Macro Economics Class 12 Concept of National Income – GDP : GNP
National Income refers to the total of all the goods and services produced in a country during a financial year. In other words, a national income is the outcome of all the economic activities of the nation such that it is valued in terms of money. In order to estimate total economic activity in a country or region, a variety of measures of national income and output including gross domestic product, gross national product, net national income, and adjusted national income are used in economics. National income helps policy-makers in formulating good economic policies both in government and in private industry. Let’s dive in to understand the Concept of National Income in context of
- Macro Economics Class 12; Table of Content:
- Concept of National Income – GDP, GNP, NNP
- Methods of Measuring National Income
- Limitation in Measuring National Income
- Need of National Income Estimation
CONCEPT OF NATIONAL INCOME:
Gross Domestic Product – GDP is the market value of goods and services produced within the country during an accounting year. This is calculated at market prices.

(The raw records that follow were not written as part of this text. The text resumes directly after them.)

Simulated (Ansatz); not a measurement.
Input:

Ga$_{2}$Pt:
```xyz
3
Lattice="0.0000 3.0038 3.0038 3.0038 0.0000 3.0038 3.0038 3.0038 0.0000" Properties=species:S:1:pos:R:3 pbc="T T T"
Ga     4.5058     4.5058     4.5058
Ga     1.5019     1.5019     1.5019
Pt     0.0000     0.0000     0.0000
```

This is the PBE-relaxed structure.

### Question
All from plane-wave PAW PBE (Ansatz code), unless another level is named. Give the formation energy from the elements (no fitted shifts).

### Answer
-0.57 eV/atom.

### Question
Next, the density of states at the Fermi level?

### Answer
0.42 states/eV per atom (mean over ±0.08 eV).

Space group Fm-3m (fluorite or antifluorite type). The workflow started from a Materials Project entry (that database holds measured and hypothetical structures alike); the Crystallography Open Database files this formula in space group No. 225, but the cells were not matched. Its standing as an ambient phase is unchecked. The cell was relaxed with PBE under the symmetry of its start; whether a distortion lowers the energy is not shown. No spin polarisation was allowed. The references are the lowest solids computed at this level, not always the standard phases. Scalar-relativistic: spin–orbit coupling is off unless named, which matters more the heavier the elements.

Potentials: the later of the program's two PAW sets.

GDP be calculated in the following ways:
- The Product Method: In this method, GDP is the sum of goods and services including agriculture and allied services; mining; manufacturing, construction, electricity, gas and water supply; transport, communication and trade; banking and insurance, etc produced during the year.
- The Income Method: In this method, GDP is the sum of all factor incomes Wages and Salaries (compensation of employees), Rent, Interest and Profit.
- Expenditure method: In this method, GDP is the sum of goods and services including consumer expenditure on services and durable and non-durable goods, investment in fixed capital such as residential and non-residential building, machinery, and inventories, government expenditure on final goods and services, export of goods and services produced by the people of country and Less imports.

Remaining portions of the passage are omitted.